[Python-ideas] Re: foo.setParseAction(lambda a, b, c: raise FuckPython(":("))

31 Oct 2019

      On Oct 31, 2019, at 16:24, Steven D'Aprano  wrote:
...
...
On Thu, Oct 31, 2019 at 02:47:35PM +0100, Andrew Barnert wrote:
...
On Oct 31, 2019, at 13:56, Steven D'Aprano  wrote:
I disagree. I think it's a pretty small breaking change,
From my test earlier on the thread, using a function to raise makes a 
function that does nothing but raise and handle an exception take more 
than twice as long. Which implies that the actual raise part (not 
counting the outer function call, handling the exception, and 
returning) is far more than twice as long.
I don't recall seeing your test code, but I don't follow your reasoning 
here.
You replied to a message from Ben that was a reply to my message with the performance test in it, which Ben was referring to in the chunk you quoted.
...
Unless you are using a custom Python build where the raise 
statement has been replaced by a raise function, I don't see how you can 
conclude that the raise statement inside a function takes "far more than 
twice as long" as a bare raise statement.
def throw(e): raise e

Test functions using throw(ValueError("something")) vs. raise ValueError("something").
...
So on my machine, raise-in-a-function is about 70% slower than raise, 
not 100% or more.
OK, and it’s possible that on a different machine those functions would be only 50% slower instead of 70% or more than 100%. So what? You can’t answer “it’s too slow” with “it’s only too slow on some machines”, much less “it’s only too slow on some machines; on others it’s arguably maybe on the border of acceptable”. It’s still significantly slower.
...
That's a pure-Python function. It's possible that a 
builtin function in C will have less overhead.
Sure, while I already mentioned in the previous message. Other things you didn’t address include the cost of looking up a builtin (which I don’t think is a big deal, but the OP was worried about it, and your test doesn’t include it)… but better if you go back and read the thread you’re replying to rather than me trying to summarize it badly.
...
But to paraphrase the prevailing opinion expressed in the "word list" 
thread, you cannot possibly be seriously worried about a few micro- 
seconds difference. (Only slightly serious.)
But this is different. Parsing a global constant is something you do once, at module compile time, so who cares about a few us. Printing is already slow, and you already can and do work around that when performance matters, so who cares about a few us. Raising exceptions is something you’re forced to do all over the place. Maybe thousands of times per second. So you may need to care about a few us.
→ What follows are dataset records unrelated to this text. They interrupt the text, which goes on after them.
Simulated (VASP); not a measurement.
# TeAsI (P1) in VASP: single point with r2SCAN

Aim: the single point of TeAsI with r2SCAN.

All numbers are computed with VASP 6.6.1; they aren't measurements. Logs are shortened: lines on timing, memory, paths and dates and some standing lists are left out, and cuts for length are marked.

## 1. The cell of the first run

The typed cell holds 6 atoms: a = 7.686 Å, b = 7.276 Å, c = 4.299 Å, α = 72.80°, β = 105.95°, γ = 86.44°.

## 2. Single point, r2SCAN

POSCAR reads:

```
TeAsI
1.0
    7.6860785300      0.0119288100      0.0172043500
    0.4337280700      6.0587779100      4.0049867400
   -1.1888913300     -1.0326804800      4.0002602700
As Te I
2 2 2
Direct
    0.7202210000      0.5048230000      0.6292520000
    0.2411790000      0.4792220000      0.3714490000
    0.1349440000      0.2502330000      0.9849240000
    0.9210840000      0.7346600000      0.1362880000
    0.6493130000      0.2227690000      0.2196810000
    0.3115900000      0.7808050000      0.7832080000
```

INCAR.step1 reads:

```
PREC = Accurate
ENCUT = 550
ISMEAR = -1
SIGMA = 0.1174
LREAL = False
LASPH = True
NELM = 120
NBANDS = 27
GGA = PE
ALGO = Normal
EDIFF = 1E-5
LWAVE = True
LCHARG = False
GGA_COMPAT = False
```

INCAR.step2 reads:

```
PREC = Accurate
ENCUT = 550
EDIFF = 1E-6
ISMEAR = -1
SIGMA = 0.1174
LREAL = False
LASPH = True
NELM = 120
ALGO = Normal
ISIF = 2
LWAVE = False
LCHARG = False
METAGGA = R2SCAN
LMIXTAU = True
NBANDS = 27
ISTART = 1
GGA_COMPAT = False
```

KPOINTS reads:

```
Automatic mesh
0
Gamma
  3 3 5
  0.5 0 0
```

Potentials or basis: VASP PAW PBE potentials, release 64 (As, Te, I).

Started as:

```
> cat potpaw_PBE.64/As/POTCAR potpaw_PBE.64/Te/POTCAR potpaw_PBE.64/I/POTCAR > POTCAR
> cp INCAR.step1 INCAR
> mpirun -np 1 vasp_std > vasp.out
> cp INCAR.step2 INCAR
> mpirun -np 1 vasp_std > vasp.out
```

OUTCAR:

For example, if I need to Iterate through a ton of tiny sequences, each one of them has to raise StopIteration. A ton of times in the middle of my code is not the same as one time at module compilation.
...
In this case, I'm not that worried about micro-benchmarks unless they 
can be shown to add up to a significant performance degradation in 
macro-benchmarks too.
I think the onus is on people who want this feature to prove that it doesn’t affect the performance of real-line code, not on people who don’t think it’s necessary to prove that it does.
...
...
Also, there are many places in the Python data model where you have to 
raise an exception, such as StopIteration;
Does the Python data model not have function calls? *wink*
Yes, it does. So if you proposed something that made every function call 100% slower on my machine (even if it was only 70% slower on yours, even if it was only a matter of a few microseconds), then I would be raising the exact same objection.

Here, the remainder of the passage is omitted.